I say inside myself kyrie and I breathe out and eleison and I breath in and christie and I breathe out and eleison and I breathe in and I move my thumb up to the first bead and I say inside myself [...] Ave Maria Gratia plena Dominus tecum Benedicta tu in mulieribus


Hailed by Karl Ove Knausgard as a “major European writer,” and, with Septology, a finalist for the Booker Prize, Fosse’s voice is unfunny, deep, and repetitive, at times to hypnotic effect. In the text, Asle, looking back at his life, realizes his raison d’être for becoming a painter. In day-to-day life, “these pictures lodged inside me, yes” and “they’re almost all connected to something bad that I remember, the light is linked to the darkness, yes, that’s how it is…”

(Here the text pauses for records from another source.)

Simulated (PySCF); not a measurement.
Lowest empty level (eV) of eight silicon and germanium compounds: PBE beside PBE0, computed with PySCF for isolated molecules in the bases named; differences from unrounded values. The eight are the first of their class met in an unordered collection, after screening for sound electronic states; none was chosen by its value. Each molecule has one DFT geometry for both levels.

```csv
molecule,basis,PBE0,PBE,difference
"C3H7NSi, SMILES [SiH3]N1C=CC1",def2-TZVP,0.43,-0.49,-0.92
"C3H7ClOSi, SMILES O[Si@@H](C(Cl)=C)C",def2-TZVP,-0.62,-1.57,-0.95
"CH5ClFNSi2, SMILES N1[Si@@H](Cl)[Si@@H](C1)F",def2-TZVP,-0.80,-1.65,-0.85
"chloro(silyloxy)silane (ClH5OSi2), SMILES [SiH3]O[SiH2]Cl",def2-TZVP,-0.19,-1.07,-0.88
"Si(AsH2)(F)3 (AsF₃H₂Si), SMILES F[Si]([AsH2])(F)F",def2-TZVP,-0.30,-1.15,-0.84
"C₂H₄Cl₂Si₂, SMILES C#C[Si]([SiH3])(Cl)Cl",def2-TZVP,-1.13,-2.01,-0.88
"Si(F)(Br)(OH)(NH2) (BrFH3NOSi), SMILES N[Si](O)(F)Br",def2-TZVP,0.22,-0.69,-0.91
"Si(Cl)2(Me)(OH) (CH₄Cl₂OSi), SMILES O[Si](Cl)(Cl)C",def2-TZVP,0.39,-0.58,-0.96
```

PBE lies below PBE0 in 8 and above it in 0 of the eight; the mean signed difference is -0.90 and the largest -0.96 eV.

Such an artistic process—luminescent and weighty—evokes Emily Dickinson. “There's a certain Slant of light,” Dickinson writes, “Winter Afternoons-/That oppresses,” she says, “like the Heft/of Cathedral Tunes-”. Light melds with that of a sacred air melds with something oppressive. After pictures are lodged in Asle, he feels a need to dislodge them; to externalize some aspect of his soul, often painful. Feels an itch he needs to scratch, transmute, then release, by way of oil and canvas. Each painting must, according to Asle’s philosophy, radiate a light in order to gain legitimacy. In his artwork, the illegible and obscure eclipses that which can be viewed and understood.

“I know the difference between a good picture and a bad picture,” Asle goes on, “and I know that I can paint pictures that only I can paint, because I have my very own inner picture that all the other pictures come from, so to speak, or that they all try to get to, or get close to, but that one innermost picture can’t be painted, and the closer I am to that inner picture when I paint the better I paint”.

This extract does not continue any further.